One of the central questions in the theory of deep learning is to understand how neural networks learn hierarchical features. The ability of deep networks to extract salient features is crucial to both their outstanding generalization ability and the modern deep learning paradigm of pretraining and finetuneing. However, this feature learning process remains poorly understood from a theoretical perspective, with existing analyses largely restricted to two-layer networks. In this work we show that three-layer neural networks have provably richer feature learning capabilities than two-layer networks. We analyze the features learned by a three-layer network trained with layer-wise gradient descent, and present a general purpose theorem which upper bounds the sample complexity and width needed to achieve low test error when the target has specific hierarchical structure. We instantiate our framework in specific statistical learning settings -- single-index models and functions of quadratic features -- and show that in the latter setting three-layer networks obtain a sample complexity improvement over all existing guarantees for two-layer networks. Crucially, this sample complexity improvement relies on the ability of three-layer networks to efficiently learn nonlinear features. We then establish a concrete optimization-based depth separation by constructing a function which is efficiently learnable via gradient descent on a three-layer network, yet cannot be learned efficiently by a two-layer network. Our work makes progress towards understanding the provable benefit of three-layer neural networks over two-layer networks in the feature learning regime.

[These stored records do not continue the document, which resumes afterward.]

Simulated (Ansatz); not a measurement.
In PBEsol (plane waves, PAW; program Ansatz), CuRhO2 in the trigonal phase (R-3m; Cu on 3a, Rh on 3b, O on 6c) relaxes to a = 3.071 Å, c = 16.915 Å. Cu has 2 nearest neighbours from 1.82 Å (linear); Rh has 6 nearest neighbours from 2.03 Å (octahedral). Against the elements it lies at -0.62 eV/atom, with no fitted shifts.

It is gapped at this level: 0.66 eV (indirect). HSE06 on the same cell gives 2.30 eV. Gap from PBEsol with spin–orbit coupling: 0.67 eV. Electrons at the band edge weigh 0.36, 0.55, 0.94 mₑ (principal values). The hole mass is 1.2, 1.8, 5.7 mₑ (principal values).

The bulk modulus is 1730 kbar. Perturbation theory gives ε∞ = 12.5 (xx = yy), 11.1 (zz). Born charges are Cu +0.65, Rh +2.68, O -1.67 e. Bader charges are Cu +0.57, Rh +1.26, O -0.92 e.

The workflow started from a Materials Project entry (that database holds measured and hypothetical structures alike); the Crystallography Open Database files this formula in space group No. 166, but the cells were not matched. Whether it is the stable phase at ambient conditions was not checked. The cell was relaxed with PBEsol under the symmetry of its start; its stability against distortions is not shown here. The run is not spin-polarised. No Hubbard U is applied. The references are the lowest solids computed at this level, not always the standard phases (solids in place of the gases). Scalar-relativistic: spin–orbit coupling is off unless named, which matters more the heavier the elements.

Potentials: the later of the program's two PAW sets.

翻译：深度学习理论的核心问题之一是理解神经网络如何学习层次化特征。深度网络提取显著特征的能力对其卓越的泛化能力以及预训练与微调的现代深度学习范式都至关重要。然而，从理论视角看，这一特征学习过程仍鲜为人知，现有分析大多局限于双层网络。本研究表明，三层神经网络具有可证明比双层网络更丰富的特征学习能力。我们分析了通过逐层梯度下降训练的三层网络所学习的特征，并提出了一个通用定理，该定理在目标函数具有特定层次结构时，为达到低测试误差所需的样本复杂度与网络宽度提供了上界。我们在具体的统计学习场景——单索引模型与二次特征函数——中实例化了我们的框架，并证明在后一场景中，三层网络获得的样本复杂度优于所有现有双层网络的保证。关键在于，这一样本复杂度的改进依赖于三层网络高效学习非线性特征的能力。随后，我们通过构造一个函数，建立了基于优化的具体深度分离：该函数可通过三层网络上的梯度下降高效学习，却无法由双层网络高效学习。我们的工作朝着理解三层神经网络在特征学习机制中相对于双层网络的可证明优势迈出了重要一步。